It really hit me a couple years back right in the middle of one of the most exciting periods of my life. Things had finally taken off. The restaurant was filled night after night, my two cookbooks were doing well and I was hard at work on a new one.

I was launching my own TV show and I’d even let myself splurge and buy a sleek 27-foot motorboat, although I didn’t know much about piloting it.

I had my own dream house looking out over the sky-blue water and the green palm-drenched islands on the horizon. I could watch the dolphins play. But when I was home with just my two shih tzus, Sam and Otis, I didn’t enjoy it. I tell you, all that success just left me feeling lonesome.

Pray, Paula, pray, I thought. I know about prayer. Prayer has been as big a part of my life as food. You can pray anytime, even when you cook. You can hold a person’s name in your head as you stir a sauce or chop a tomato or flip a piece of chicken in a frying pan. You can ask for God’s help while you sift, salt and season.

Prayer is what got me through the death of my parents when I was only 19. Prayer was about all I had when my marriage failed, leaving me with two boys to take care of. So why couldn’t I pray now?

Day after day, I’d sit in front of my computer, working on the book. I felt so isolated. I’d look out at that boat bobbing at the dock and just shake my head. What had I been thinking?

I searched for the right words to pray. I knew I had plenty to be thankful for. After years of struggle I could surely count my blessings. I could thank God for my boys, Jamie and Bobby, who had helped me in my business from the day I started out with the little catering company, which I called “The Bag Lady,” ran out of my kitchen.

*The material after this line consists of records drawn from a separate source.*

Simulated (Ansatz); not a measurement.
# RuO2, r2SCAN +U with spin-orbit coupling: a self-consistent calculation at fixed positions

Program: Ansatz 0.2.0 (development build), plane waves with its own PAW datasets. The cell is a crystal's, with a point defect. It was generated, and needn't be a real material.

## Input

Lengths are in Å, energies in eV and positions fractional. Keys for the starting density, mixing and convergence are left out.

The boys ran all over town delivering my meals. They were my busboys, hosts and waiters. Their girlfriends helped too. Bless me, how they helped!

But when I closed my eyes, I would also think of all the people who were gone. My mother and my daddy. My uncle George. My grandmother, who really taught me all the principles of good southern cookin’. It’s a hand-me-down art.

She started out with a little hot dog stand in Hapeville, Georgia, and her cooking did so well she moved up to country steak and creamed potatoes. The staples of southern food are butter, sugar, salt, pepper, hot sauce, vinegar, ham hocks and, to put it bluntly…fat! It’s comfort food. Pretty easy to love.

The dishes don’t require split-second timing and they don’t fall. And your kids don’t have to acquire a taste for it, ’cause we just heap good food on a plate and start eating.

Maybe what I needed was somebody I could cook for, all on my own. I had a vision of my life as a big pie, with 95 percent of that going toward work and five percent left for family.

Something was out of whack. Sure, I needed to get out and meet people. But how was I going to do that? I wasn’t going to drop in at some bar. And though I love going to church, I couldn’t be away from the restaurant most Sundays. It was our biggest day.

My one day off, Monday, I had to use for writing the book. Catch-up day, I called it. But putting down one recipe after another made me all the more lonesome. No amount of hard work could cover up for that. I just had to let it go. Unlike a good recipe, my life wasn’t perfect. Fact was, it was a mess! And now it was time to hand it over to the Lord—the whole thing—and let him deal with it.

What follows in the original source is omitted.